After a strong year for new generation in 2012, led by a blowout wind boom, building new power facilities is down 24% in 2013 through September. So far, 10,717 megawatts have been built.
http://www.ferc.gov/legal/staff-reports/2013/sept-energy-infrastructure.pdf.
By comparison, at this point in 2013, a big 14,217 megawatts had been already brought on line. Importantly, these numbers do not include distributed solar, an important exclusion, as is discussed further below.
The 24% decline in new generation results from a huge drop in new wind capacity and a significant decline in new coal power. Through September, just 961 megawatts of new wind had been connected to the grid, compared to 5,043 megawatts at the same point in 2012.
New coal capacity in 2013 is also down from 2012. Through this September, 1,543 megawatts of new coal has come on line, compared to 2,359 megawatts at this point in 2012.

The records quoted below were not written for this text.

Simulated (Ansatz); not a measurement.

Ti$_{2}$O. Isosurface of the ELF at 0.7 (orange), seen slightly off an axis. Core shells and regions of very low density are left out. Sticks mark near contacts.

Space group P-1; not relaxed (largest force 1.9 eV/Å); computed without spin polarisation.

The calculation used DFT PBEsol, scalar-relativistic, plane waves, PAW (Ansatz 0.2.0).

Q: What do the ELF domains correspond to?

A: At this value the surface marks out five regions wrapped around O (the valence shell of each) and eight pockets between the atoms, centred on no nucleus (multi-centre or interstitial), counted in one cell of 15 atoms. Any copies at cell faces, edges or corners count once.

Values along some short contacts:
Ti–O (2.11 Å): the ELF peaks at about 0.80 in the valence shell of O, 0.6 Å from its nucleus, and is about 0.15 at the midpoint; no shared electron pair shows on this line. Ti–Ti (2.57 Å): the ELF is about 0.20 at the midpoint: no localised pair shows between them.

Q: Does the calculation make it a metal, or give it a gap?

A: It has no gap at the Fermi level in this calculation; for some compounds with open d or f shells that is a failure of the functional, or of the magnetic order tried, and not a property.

Strong gains this year in new solar and natural gas capacity have not been enough to offset the wind and coal declines. It, however, is important to note that FERC does not include in the solar category distributed solar. When solar and distributed solar specifically were tiny parts of new generation capacity coming on line, excluding distributed solar from the FERC data was not a major weakness in its data. But now that exclusion does provide an importantly incomplete of new electricity generating capacity in the USA.